Monday, August 29, 2005

Megachurch pastor biggest beneficiary of charity he founded (RUDE COMMENTARY)

Associated Press

Jesus wasn't broke, and leaders of churches shouldn't be either. Jesus had his legitimate needs met, mostly by his women followers. He said that it was about as difficult for a rich man to get into the Kingdom of God, as it is for a Camel, through the eye of a needle. (The bit about "though all things are possible with God, was, according to scholars, added later, to perhaps soften one of Jesus great teachings. He advised the wealthy gentleman, who had apparently lived a quite righteous life, for he said that he obeyed the Laws of Moses, faithfully, to sell it all and give the profits to the poor. He didn't say, "well, let's big a humongous structure where people, who have deified me and turned me into an icon and see how rich we can all become off selling God." 
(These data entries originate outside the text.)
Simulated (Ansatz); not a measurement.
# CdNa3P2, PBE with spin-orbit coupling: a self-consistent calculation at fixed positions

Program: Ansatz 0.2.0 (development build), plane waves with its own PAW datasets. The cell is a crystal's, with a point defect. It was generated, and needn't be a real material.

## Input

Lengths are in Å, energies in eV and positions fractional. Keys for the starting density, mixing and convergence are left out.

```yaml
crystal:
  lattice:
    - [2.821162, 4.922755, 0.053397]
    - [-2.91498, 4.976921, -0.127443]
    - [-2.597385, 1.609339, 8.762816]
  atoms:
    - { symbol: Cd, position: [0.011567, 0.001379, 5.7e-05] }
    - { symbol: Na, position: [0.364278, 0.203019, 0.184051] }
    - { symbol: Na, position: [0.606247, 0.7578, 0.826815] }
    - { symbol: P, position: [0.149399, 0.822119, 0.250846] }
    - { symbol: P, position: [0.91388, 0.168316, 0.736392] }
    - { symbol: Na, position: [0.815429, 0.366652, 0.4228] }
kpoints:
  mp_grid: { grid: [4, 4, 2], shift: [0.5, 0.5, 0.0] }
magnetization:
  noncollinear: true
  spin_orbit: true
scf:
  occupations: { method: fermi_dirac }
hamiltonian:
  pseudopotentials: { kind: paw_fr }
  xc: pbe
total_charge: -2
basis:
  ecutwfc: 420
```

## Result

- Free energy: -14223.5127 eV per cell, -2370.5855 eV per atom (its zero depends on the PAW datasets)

As a matter of fact, Jesus was usually a fairly polite man, though he said what he thought, without hesitation, for the most part. He had his moments when he was a little snarly and rude to people, but the biggest fit he ever threw was about those money-changers in the Temple. He knew, as one can tell from a thorough study all of his teachings, that money corrupted people, because it meant power, in his day, just as in ours. 

That's what Bishop Eddie Long, who heads Georgia's biggest church, has to say in defense of his grand lifestyle, funded largely by the nonprofit religious charity he started in 1997.

According to tax records, Bishop Eddie Long Ministries, Inc. provided him with more than $3 million in salary and benefits, including a $1.4 million 20-acre home and use of a $350,000 Bentley. Long also received more than $1 million in salary, including $494,000 in 2000. This guy is sort of like a christian Rashnesh, eh? This is no man of God. He is a idol worshipper; the biggest graven image going, MONEY.

Long maintains the money came from royalties, speaking fees and several large donations - not from members of New Birth Missionary Baptist Church, where he became pastor in 1987. The charity stopped operating in 2000.

During his 18-year tenure, New Birth has swelled from 300 members to 25,000. Long told the Atlanta Journal-Constitution he heads an international corporation, not just a church.

"You've got to put me on a different scale than the little black preacher sitting over there that's supposed to be just getting by because the people are suffering," he said. I can't even comment on this, it is so incredibly ludicrous.

Long's charity and his church were separate organizations, and his charity was incorporated as a nonprofit religious corporation - not a church. He and his wife, Vanessa, were two of the charity's four board members.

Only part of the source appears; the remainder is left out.